BhariD has asked for the wisdom of the Perl Monks concerning the following question:

I am working with a string consisting of characters A-Z and four characters A,C,G,and T are of particular interest. I am trying to extract substrings from the string that qualifies the following conditions:

1] Distance between A,C,G, or T to any other A,C.G, or T should be 0 to 8 characters.

for example: string: AGRTGAXWXX

substrings: AG, AGRT, AGRTGA, GRT, GRTG, GRTGA, TG, TGA, GA

2] I want the maximum length substring possible, in above example,

string: AGRTGAXWXX

I would just want the substring: AGRTGA

as all the other substrings are part of this longest substring and this has the maximum distance between A and A within the distance allowed.

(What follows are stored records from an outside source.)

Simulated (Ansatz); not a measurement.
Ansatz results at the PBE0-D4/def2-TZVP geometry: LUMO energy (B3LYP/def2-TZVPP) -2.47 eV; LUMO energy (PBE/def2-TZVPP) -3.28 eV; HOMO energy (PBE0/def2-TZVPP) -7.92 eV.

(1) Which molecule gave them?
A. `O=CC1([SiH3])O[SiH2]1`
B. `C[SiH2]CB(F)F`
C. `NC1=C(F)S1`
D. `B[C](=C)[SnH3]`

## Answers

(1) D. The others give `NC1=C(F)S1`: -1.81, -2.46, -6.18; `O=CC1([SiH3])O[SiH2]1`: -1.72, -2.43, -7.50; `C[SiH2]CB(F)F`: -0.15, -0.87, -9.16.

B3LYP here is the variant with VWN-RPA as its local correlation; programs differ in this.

I have this so far: can anyone help please?

#!/usr/bin/perl use strict; use warnings; my %uniq=(); my $string = 'ACRMGAHKMAHGTXX'; substr($string, $_, 10 ) =~ m[([AGTC].{0,8}[AGTC])] and ++$uniq{ $1 } for 0 .. length( $string )-1; for my $key (keys %uniq){ print $key, "\n"; } #above code outputs the following: GAHKMAHG CRMGAHKMA AHGT AHKMAHGT GT GAHKMAHGT ACRMGAHKMA #and I only want the following: ACRMGAHKMA GAHKMAHGT

Anyone has any suggestions? Thanks!

  • Comment on substring selection from a string on certain qualifying conditions
  • Download Code

Replies are listed 'Best First'.
Re: substring selection from a string on certain qualifying conditions
by BrowserUk (Patriarch) on Dec 08, 2010 at 18:32 UTC

    A few more examples would be good, but this produces the desired output for the two you given:

    C:\test>876075 AGRTGAXWXX : [ AGRTGA ] ACRMGAHKMAHGTXX : [ GAHKMAHGT, ACRMGAHKMA ]
    #! perl -slw use strict; use Data::Dump qw[ pp ]; sub maxMatches { my $s = shift; my %uniq; LOOP: for my $o ( 0 .. length( $s ) - 10 ) { my( $match ) = $s =~ m[.{$o}([ACGT].{0,8}[ACGT])]; m[$match] and next LOOP for keys %uniq; $uniq{ $match }++; } return keys %uniq; } while( <DATA> ) { chomp; printf "$_ : [ %s ]\n", join ', ', maxMatches( $_ ); } __DATA__ AGRTGAXWXX ACRMGAHKMAHGTXX

    Examine what is said, not who speaks -- Silence betokens consent -- Love the truth but pardon error.
    "Science is about questioning the status quo. Questioning authority".
    In the absence of evidence, opinion is indistinguishable from prejudice.
Re: substring selection from a string on certain qualifying conditions
by ikegami (Patriarch) on Dec 08, 2010 at 19:29 UTC
    What should the following return?
    AXXAXXAXXXXXXXXXXXXXXAXXA

    "AXXAXXA" and "AXXA", or just "AXXAXXA"?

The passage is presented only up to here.